Stirring the recall muddle

Just when it seemed likely that a needless fringe effort to recall Mayor Littlefield over a justifiable tax increase might at last be resolved in Circuit Court next week, the issue has been elevated from a misbegotten farce to a longer running absurdity. Chris Clem, the part-time attorney for the county Election Commission, gave it longer legs Thursday with his surprise decision -- without the election commission's approval -- to expand the legal conflict to new and novel fronts.

On one front, he has wrongly undertaken to counter-sue the mayor for the cost of his challenge over the election commission's apparent failure to comply with state recall provisions for acceptable signatures and petitions before certifying a contested recall election. Clem's lawsuit, which he filed under the name of the election commission, further challenges both the constitutionality of the state recall law, as well as the state attorney general's office for its defense of the state law, which a lower court has said prevails over the city's own muddled recall statute.

Clem's counterclaims, particularly his unexpected third-party complaint against Tennessee Attorney General Robert E. Cooper Jr. over the alleged unconstitutionality of the state's recall law, is especially unusual and over-reaching. Circuit Court Judge Jeff Hollingsworth reasonably deferred his scheduled Monday hearing on the matter until February to consider the new dimensions of the conflict.

Tennessee's county election commissions operate under the Tennessee Department of State. Their duty is to fairly administer elections in an orderly, timely manner as prescribed under state law. Though majority control of the commissions rotates to the political party of the governor, these public service agencies, as an arm of the state, are supposed to function without partisan bias.

So it is unique, if not out of order, for an election commission to challenge the constitutionality of a state election law, which, having been vetted at the time of its enactment by the state attorney general's office, automatically carries the state's presumption of constitutionality. It certainly is unusual -- if not overtly partisan -- for a part-time county election commission attorney to take it upon himself to challenge both the state's recall law, and to name the state attorney general as a defendant on that grounds. Hopefully, it will be quickly kicked out when it comes to court.
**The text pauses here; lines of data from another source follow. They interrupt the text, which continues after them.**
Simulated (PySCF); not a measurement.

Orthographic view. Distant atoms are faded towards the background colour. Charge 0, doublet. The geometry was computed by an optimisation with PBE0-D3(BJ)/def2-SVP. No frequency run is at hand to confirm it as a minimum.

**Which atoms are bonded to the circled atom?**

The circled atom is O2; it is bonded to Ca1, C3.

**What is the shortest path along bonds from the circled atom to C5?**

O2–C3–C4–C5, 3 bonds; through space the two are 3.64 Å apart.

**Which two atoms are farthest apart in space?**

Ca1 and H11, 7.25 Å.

The mayor has reasonably claimed that the state recall law which takes precedence over the city's less strenuous recall ordinance. Clem now alleges that the state recall law is unconstitutional because it exempts Tennessee's two largest counties.

In fact, Clem, a former state legislator, surely is aware that many state laws exempt counties and municipalities of a certain size for a variety of reasons. Exemptions may be granted, for example, because some counties and municipalities, under own charters, have already enacted laws that are more strenuous than minimal state laws.

Indeed, the only reason the state law has come into play in the city's present recall issue is because of the controversy over whether the city's own recall ordinance meets the state's minimal standards for recall elections, and whether it was legally incorporated into the city's charter.

So Clem's attempt to make an issue of the constitutionality of the state recall law is curious, and more so because he has done so without the election commission's formal approval.

The timing and breadth of Clem's response to the mayor's rather routine legal challenge is vexing for other reasons. It needlessly extends the legal wrangling, even as the commission has already wrongly begun to issue qualifying petitions for an August election to replace Mayor Littlefield, though his office has not yet legally been declared vacant. The sum of those actions reeks of broad, wrongful partisan motivation in support of the recall's sponsors.

Mayor Littlefield has a legitimate responsibility to protect his office from the dictates of a small, myopic and disgruntled minority of the city's registered voters whose recall petitions apparently fail the state's minimum standards, and turn the electoral process upside down. The election commission's apparent bias to advance the recall has been disturbing from the beginning. Clem's actions make it look worse.